According to another aspect of the invention, there is provided a power tool including a chuck having a chuck body and a locking means for locking an operational tool within the chuck, the power tool being operable in an adjustment mode to move the locking means between an open position in which the operational tool is free within the chuck and a locking position in which the locking means secures the operational tool within the chuck, and the power tool being operable in a working mode to drive rotation of the operational tool to perform work, the chuck body including a section for direct engagement with a chuck release tool to allow a user to manually move the chuck body and thereby move the locking means between the locking position and the open position.

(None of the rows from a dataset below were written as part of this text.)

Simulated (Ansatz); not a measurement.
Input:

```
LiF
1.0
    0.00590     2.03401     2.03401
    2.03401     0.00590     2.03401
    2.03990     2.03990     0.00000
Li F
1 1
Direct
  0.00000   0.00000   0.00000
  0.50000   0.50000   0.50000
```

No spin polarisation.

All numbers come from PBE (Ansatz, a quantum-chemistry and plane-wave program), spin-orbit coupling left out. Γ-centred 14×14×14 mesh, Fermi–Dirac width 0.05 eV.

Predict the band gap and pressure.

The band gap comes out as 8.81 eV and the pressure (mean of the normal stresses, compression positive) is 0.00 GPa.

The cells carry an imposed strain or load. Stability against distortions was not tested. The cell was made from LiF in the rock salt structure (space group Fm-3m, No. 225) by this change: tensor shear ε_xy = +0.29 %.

In one form, the power tool is switchable between the adjustment mode and the working mode. The power tool may also include a motor that is operable in the adjustment mode to move the locking means between the open position and the locking position, and that is operable in the working mode to drive rotation of the operational tool to perform work.

As can be appreciated, the chuck body can have a variety of different configurations. In one form, the chuck body includes at least one rib or slot for interconnecting with a rib or slot of the chuck release tool. In another form, the chuck body includes recesses in which projections of the chuck release tool can be inserted. The recesses may be in a front surface of the chuck body. In yet another form, the chuck body includes a shaped recess, slot or hole which is engageable with a correspondingly shaped surface or body included in or on the chuck release tool. The chuck body may include a nut like portion for engagement with a spanner type head of the chuck release tool.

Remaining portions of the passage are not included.